Re: websockets

James Roper Thu, 15 Feb 2018 15:57:01 -0800

Hi Pavel,

Sorry for taking a while to respond, I've been travelling and wanted to
take the time to properly understand the concerns you've raised.

The reasoning you've stated for the current API design is all sound, and
obviously the choice to go with that design and not others depends on the
goals of the API. I don't think I'm in a position to be able to disagree
with the goals that you've set, I'm sure you've done a lot of research,
talked to a lot of people and got a lot of feedback. So I'm happy to accept
that the current API as it stands is a good one and should stay as is.

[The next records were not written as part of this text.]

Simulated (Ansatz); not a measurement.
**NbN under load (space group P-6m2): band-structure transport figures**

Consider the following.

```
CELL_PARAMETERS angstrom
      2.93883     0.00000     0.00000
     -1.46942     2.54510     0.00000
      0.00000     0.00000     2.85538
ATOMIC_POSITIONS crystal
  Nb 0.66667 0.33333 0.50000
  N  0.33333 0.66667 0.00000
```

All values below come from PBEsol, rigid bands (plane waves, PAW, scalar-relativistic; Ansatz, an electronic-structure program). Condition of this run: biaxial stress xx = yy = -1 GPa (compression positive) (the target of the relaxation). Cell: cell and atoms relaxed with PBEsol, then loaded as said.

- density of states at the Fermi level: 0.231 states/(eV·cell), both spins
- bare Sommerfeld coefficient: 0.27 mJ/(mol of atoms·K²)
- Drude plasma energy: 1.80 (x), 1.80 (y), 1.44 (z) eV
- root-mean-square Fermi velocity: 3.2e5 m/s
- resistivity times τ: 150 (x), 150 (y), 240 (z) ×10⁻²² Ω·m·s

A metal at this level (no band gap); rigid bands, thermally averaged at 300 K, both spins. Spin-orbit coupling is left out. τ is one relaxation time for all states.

The question for me then is whether there is value in introducing an
additional higher level API (ie, a reactive streams based API) for the
purposes of integration with other libraries that provide RS support.
Introducing another API, regardless of what that API is, obviously has
drawbacks as it increases the surface area of the API, and thus complexity,
and also potentially introduces confusion for application developers as
they now have two different ways of achieving things, and they need to know
which to use when. So, the value of that API must be high enough to
outweigh those drawbacks. I strongly believe that a Reactive Streams based
API does add enough value to do that - and the post that I shared in my
previous email demonstrates how an ecosystem where reactive streams is
embraced can provide a lot of value to application developers. So I'm happy
to talk more here about use cases and code samples etc if you don't agree
here.

To address the issues you raised - I think when providing reactive streams
integration, we need to accept that it is a high level API, and there can
be costs associated with it - performance costs, in some cases
functionality costs, etc. This is the cost of abstracting a problem away so
that many different libraries can reliably integrate with each other -
there are many libraries that work with reusable buffers, but there is no
standard for how the lifecycle of those buffers are managed, in some cases
they get reused immediately, in other cases, for example, in Netty, they
use reference counting, and transparently return the buffer to a pool when
the reference count reaches zero. The Reactive Streams spec specifically
decided not to deal with this side of integrating streaming libraries,
which means either that some out of band mechanism needs to be provided for
signalling the end of use of buffers (which puts constraints on interop
because not every RS sink/source that you might plumb in would support
integrating with that out of band mechanism), or that reusable buffers
cannot be used - in general, the latter would probably be preferred, as
high level concurrency integration code generally requires messages sent
between different components to be immutable anyway.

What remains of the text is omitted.